THE
STEPMOTHER
Chichester Festival Theatre at the
Minerva
09.09.2017
As
seems to be the fashion on both sides of the road here, the stage is
stygian as we walk in. This time, Tim Hatley's set – walled-off
from the audience to dado height -
is concealed
in a black gauze box, which serves as an Act Curtain for this
traditional well-made play.
The
space inside becomes,
with neatly choreographed changes of furniture and props, the house
in Surrey, an office and a gentleman's flat in Albany.
It's
the world of Galsworthy, Shaw or Somerset Maugham.
And
also the world of Githa Sowerby; the difficult “second play”
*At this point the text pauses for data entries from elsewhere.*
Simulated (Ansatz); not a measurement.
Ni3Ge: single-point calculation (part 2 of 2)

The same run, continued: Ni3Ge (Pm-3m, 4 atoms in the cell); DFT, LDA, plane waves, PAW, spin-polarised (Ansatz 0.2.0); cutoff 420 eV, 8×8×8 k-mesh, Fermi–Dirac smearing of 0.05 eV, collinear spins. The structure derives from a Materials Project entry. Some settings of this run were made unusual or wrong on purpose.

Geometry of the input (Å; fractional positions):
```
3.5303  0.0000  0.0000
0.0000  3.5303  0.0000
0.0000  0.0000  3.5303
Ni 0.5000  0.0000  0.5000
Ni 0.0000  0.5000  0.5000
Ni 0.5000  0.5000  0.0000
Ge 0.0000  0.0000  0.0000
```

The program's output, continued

which followed her successful Rutherford and Sons.
It
has scarcely been seen since its première
in 1924. Too old-fashioned, melodramatic even, for the big boys, too
difficult for the amateur stage. Also to blame, perhaps, is the very
misogyny that this powerful drama exposes.
Miss
Relph, Lois, is left a fortune by the woman whose companion she's
been. Nineteen and naïve, still grieving, she's easy prey for the
woman's brother, who believes the inheritance should have been his.
“Fanny never liked me,” he whinges. He prevents the solicitor
from seeing her, and welcomes the girl into the house, at first as
governess to his two little girls.
Ten
years pass.
Lois
is now a successful businesswoman, using her skills as a seamstress
to run the Ginevra couture house. But the repellent Eustace has lost
all her money in risky investments, and it becomes clear that there
is nothing
left,
save the income from the dress shop.
All
the men involved, it seems, have conspired to keep the truth from
her. “I hate talking business
with
a woman,” complains the family solicitor [Simon Chandler]; he will
try his utmost to prevent his son [Samuel Valentine, resplendent in
full dress uniform] from wedding Eustace's elder daughter [an
excellent Eve Ponsonby].
As
the monstrously manipulative Eustace, Will Keen gives a memorably
reptilian performance, trembling with barely repressed violent rages,
but managing to “smile and smile and be a villain”. His opposite
in almost every way is
kind
dependable Peter, neighbour and financier, played with a fine sense
of period by David Bark-Jones.
Ophelia
Lovibond is Lois, movingly progressing from naïve, tearful teenager
to capable business-woman to bruised, broken victim.
There's
strong support from an outstanding company, including Joanna David as
the aged Aunt Charlotte, Sharon Wattis
as a moody maid, and Macy Nyman contributing a
touching study of the dumpy younger daughter who goes to pieces as
she learns of her stepmother's plight, her father's wickedness and
Lois's infidelity.
Richard
Eyre's immaculate production is probably more physical than
the original of almost a century ago; it is shockingly
brutal in its portrayal of the masculine mores of its time, by no
means irrelevant in our own era.
Act
One ends with a tender moment of love-making by the embers of the
drawing room hearth. Act Two with tea for three, and countless
questions unanswered: will
the awful Eustace use Lois's £200 to start anew in the Antipodes –
like Abel Magwitch ? Will Monica marry her Cyril, and will Lois find
happiness with Peter, her rock, whose last awkward telephone call
sends his love only as an afterthought …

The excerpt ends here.